Saturday, September 14, 2019

Trying To Loose A Glove




The lights on the Dalles dam glowed red white and blue all night long.The large flag painted on the powerhouse is kinda like the one on a Union Pacific Locomotive. Maybe its painted by the same person. Or they got the pattern at paint a flag dot com.

 All that patriotism only made me think that our national legacy will be the destruction of all the things that keep humans alive, oh and war.

I rode on downstream to Hood River and roamed around for a while thinking aboot where I should go next.  I settled on going to Astoria so as to then be able to ride the entire Oregon, and part of California coast.

I needed to get back to Washington to do this, and it just so happened there was a bridge nearby. I headed towards it, and when I committed to going over this bridge, I learned that this was a toll bridge.
Hood River – White Salmon Interstate Bridge



 I pulled off a glove and reached in my pocket cuz I knew there were several dollar bills in there for just this type of situation, only I was wearing the new jacket I picked up in Spokane and there were no dollar bills in the pocket.
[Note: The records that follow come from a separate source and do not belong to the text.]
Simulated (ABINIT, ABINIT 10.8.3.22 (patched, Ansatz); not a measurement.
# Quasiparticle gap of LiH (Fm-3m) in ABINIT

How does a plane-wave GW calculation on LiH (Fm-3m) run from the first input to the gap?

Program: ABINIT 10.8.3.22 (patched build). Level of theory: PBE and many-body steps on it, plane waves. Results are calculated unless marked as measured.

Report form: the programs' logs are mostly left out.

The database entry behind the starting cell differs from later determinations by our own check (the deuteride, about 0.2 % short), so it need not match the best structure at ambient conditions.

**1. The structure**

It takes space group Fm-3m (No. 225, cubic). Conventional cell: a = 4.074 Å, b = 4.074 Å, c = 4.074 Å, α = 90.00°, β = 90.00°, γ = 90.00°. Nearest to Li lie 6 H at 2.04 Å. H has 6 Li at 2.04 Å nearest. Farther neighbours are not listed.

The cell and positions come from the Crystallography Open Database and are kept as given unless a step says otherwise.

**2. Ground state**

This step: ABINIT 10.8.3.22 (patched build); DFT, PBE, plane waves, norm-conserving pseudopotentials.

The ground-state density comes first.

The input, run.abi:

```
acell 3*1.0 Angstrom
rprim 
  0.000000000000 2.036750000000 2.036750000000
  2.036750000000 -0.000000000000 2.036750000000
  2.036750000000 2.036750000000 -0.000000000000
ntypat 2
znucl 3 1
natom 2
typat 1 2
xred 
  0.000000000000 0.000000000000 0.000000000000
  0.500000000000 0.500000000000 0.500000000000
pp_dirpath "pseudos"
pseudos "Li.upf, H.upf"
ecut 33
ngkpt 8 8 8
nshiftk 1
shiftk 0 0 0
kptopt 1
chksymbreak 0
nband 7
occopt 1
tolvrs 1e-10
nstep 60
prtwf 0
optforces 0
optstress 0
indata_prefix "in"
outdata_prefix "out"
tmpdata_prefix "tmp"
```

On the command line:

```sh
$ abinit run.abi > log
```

I did the only thing you can do in this situation when there is no fast track lane,  I pulled up to the toll booth, tried not to slip on the oil, and told the attendant that this will take me a minute as my pocket book was in my pocket, and I hadn’t been able to pull it out shuffling up to the toll gate.  

She was in no hurry, and I fumbled around and pulled out a $20.00 She said don’t you have anything smaller, and I replied I have a Canadian $20.00

The toll apparently for motor bikes was only $1.00, and she handed me back two stacks of $1.00-dollar bills that were paper-clipped together. She was obviously saving them for just this type of situation. I should have counted my change but decided that keeping traffic waiting any longer probably wasn’t a good idea, so I stuck everything in my jacket pocket zipped it up and floored it.

The toll gate experience was pretty special, but I have to get my pal Daisy Corn to ride this bridge because as soon as you leave the toll booth  in Hood River the surface all the way to Washington is metal grate.
Daisy doesn’t like metal decks much. They don’t bother me except when the traffic is moving at 10 miles per hour and I am trying to keep a 900-pound motor bike going. 

I always like to look down and see the water and when I did that, I discovered that my favorite glove, well only the right one was now clinging to my jacket via some Velcro.

Briefly I thought aboot stopping and putting my glove back on, but the giant pick up truck behind me was very close, and so I carried on thinking that if my favorite right glove did become detached, that it would fly off down to the river and become lodged in a turbine causing a power outage for at least two states. That made losing a favorite glove worth while.

At the end of the bridge a traffic light afforded time enough to connect my hand with its glove, and then a left turn back on to highway 14 and low and behold something to photograph but hardly a place to pull over.


Oregon's Mount Hood

Incidentally the mountain was named by Lt. William Broughton who was a member of Captain Vancouver's discovery expedition. He named it for Samuel Hood who was a British Admiral

White Salmon is a tributary to the Columbia and the site of the White Salmon hatchery. It was the first place on the river that smelled like fish.

Little did I know I was to have a Big Foot sighting just a few miles down the road, and it was time for a break anyway, so I pulled up and ordered an espresso.